How high can you build a brick house?

I am not talking about decorative bricks or using a steel interior. A real brick structue.

Assuming cost is NO factor could you build a skyscraper? If not how high before the brick would not hold or whatever.

Using Gothic style Cathedrals as a non-steel, masonry reference I would imagine you can go at least 404 feet per Salisbury Cathedral and probably higher.

http://www.thisiswiltshire.co.uk/wiltshire/ipix/ipiximages/ipix2.html

IIRC the tallest brick structure in the US was an industrial chimney that has now been taken down. It was 335 feet tall.

http://www.rootsweb.com/~njhudson/enewark/ONT_chimney_work_1890.htm

The Cape Hatteras brick lighthouse is 208 feet tall
http://www.hatteras-nc.com/light/

I remember reading somewhere that the practical limit for a brick building is about 8 or 9 stories tall. Any taller, and the base of the building has to be made so thick that there’s no space inside for any rooms!

The Washington monument in Washington DC is 505 ft tall. It is stone which, I am just guessing, would be more resistant than brick and I also know it is one of the tallest, if not the tallest, stone structures.

Sailor, I have also heard that the Washington Monument is the tallest stone structure in the world.

“I remember reading somewhere that the practical limit for a brick building is about 8 or 9 stories tall.”

The north half of the 16-story Monadnock Building in Chicago is made of brick, and is allegedly the tallest masonry building ever built. (The south half was built later of steel-frame construction.)

http://www.bluffton.edu/~sullivanm/burnham/burnham4.html
http://www.cr.nps.gov/nr/travel/Chicago/c12.htm

“Any taller, and the base of the building has to be made so thick that there’s no space inside for any rooms!”

While the walls of the Monadnock Building are quite thick at the base – six feet thick, according to one of the above webpages – I can assure you that there are rooms, even rentable store space, on its ground floor.

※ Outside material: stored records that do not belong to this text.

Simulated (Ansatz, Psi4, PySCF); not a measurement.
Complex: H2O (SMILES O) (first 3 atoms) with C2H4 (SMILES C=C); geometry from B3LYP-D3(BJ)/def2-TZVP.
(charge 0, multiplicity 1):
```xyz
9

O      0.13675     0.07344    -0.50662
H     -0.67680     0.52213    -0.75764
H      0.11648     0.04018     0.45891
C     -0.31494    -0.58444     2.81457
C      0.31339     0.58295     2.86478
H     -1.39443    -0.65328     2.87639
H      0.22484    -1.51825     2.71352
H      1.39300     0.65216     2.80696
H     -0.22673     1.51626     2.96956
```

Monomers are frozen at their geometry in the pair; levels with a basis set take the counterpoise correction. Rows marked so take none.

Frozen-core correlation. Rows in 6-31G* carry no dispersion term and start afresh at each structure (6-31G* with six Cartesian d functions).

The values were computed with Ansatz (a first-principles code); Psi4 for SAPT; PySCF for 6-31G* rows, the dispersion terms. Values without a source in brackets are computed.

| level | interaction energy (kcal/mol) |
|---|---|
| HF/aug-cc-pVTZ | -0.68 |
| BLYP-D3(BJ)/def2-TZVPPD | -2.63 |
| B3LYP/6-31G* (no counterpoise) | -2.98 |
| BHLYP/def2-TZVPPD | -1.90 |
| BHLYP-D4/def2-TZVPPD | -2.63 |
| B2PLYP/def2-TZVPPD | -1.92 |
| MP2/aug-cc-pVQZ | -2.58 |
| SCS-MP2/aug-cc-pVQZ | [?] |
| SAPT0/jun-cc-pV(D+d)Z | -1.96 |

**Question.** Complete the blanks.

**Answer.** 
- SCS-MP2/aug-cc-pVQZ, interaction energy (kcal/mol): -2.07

Marxxx asked about a BRICK house, which is a whole other world from stone. Brick is much weaker than stone, and would be crushed by its weight long before stone would.

I know from some masonry work that I’ve had done that you can only go about 20 courses or so before you have to start installing metal lintels to support the weight above. 20 courses isn’t quite a story.

In much of the old Eastern Bloc nations, nearly all houses were unreinforced brick, due to restrictions on metal material production. This creates a fascinating contrast with the older materials of stone and timber-stucco/plaster.

But they are vulnerable to many new problems, primarily walls buckling outward as the foundations settle.

They are really thick at the bottom (I thought it was 12 feet) and they slowly get thinner, making for a real nice effect when you look straight up from the base.

A really good looking building with a great interior.

I asked this question as in the back of my mind I recall someone saying what Diceman said.

I just couldn’t find a site so I figured it was wrong.

But obviously it is floating out there somewhere right or wrong.

Also Chicago has some really beautiful brick buildings but they don’t seem to build them now.